Friday, May 16, 2014

Living Book

Today’s coffee: Columbia

I want to tell a story that I’ve been telling a lot lately to friends at church. From the time I was very little until I graduated from high school, I attended Sunday School every week at church. I heard Bible stories, learned about missionaries, prayed, and put a few coins my parents gave me in the offering plate. When I got a little older, I remember doing worksheets and study guides and answering questions. Sometimes we played games and ate a snack.

Somehow, I didn’t make it past the “fill-in-the-blank” attitude towards the Bible. What’s the correct answer? How do I make the grownups think that I’m a good little girl? If I answer the questions correctly, that’s what they think: I’m a good Christian girl. With this attitude towards the Bible, I wasn’t very motivated to do devotions or otherwise read it for myself. The Bible seemed to have very little to do with me. My senior year of high school, I started attending a Bible study group with a few other girls my age, and I started to notice that there was something more to the Bible than I what I had experienced before.

Around my third year of college, I joined a Navigators group for Bible study. We alternated who would be the leader; each person took a turn doing background research, writing questions they wanted to discuss, and coming up with application points. It felt like a barrier had been removed: I was no longer trying to figure out the correct answer or impress anyone. The worksheets and study guides actually came between me and the Bible. Rather than considering what the Bible said, I had been trying to figure out “correct answers” based on someone else’s interpretation—I was studying the study guide, not the Bible.

In graduate school, I joined an InterVarsity group, where I learned the Inductive (Manuscript Discovery) method. Each member of the group had a copy of the passage to be studied, printed out double spaced with no paragraph markers. We engaged with the text itself before bringing in any outside resources. By reading, observing, and studying the Bible together as a group, we found that the Holy Spirit drew our attention to all sorts of things we hadn’t noticed before. The Bible was no longer just a 2000+year old book; it was alive. It had things to teach and challenge us. I was finished with looking at the Bible from a distance. This book is to be entered into and lived out.

After years of ambivalence, Keith and I began to love God’s Word, and for that reason we decided to go to Regent College. Neither of us had any ambition to become pastors of missionaries; we just wanted to know the Bible and read it in the company of friends.
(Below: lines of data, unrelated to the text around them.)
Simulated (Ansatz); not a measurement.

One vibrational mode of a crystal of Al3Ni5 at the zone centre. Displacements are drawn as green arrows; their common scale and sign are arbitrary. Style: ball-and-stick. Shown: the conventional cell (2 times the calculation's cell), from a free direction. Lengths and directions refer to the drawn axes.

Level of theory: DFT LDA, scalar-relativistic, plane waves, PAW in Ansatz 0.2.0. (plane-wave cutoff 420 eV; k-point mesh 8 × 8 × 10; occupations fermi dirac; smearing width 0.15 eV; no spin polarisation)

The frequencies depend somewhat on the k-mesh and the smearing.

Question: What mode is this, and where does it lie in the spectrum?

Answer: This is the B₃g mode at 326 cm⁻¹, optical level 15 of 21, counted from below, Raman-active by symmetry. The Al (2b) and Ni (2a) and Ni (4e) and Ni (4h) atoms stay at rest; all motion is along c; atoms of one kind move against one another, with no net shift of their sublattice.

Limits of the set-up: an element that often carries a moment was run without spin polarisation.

To some extent, that hasn’t changed. We are in Japan because we want to read the Bible with Japanese people. We want to hear what our Japanese friends and colleagues think and how they understand the words that are so familiar to us.

Reading the Bible together with the Inductive method will be the centerpiece of new small groups which will start in the fall. 2 weeks ago, we introduced the Inductive method to our church with a study on John 2. We had an absurdly large group of about 25, but everyone talked and laughed and shared what they noticed and how they were challenged. (No thanks to me; I was tasked with explaining the method, but frankly my presentation was awful… but once we got started everyone seemed to get the gist of what to do and even enjoy themselves… so who cares about my failed presentation??)

Takahashi-sensei took notes with everyone's observations and questions.
Towards the end, one church member who, according to his wife, is not interested in devotions or Bible study came into the room. “It looks like you’re having fun,” he said. (I think I may have seen his wife high-fiving with the person next to her.)

Our “method” still needs some tweaking based on Japanese group dynamics and our particular church culture. I’m looking forward to hearing feedback from the group leaders tomorrow!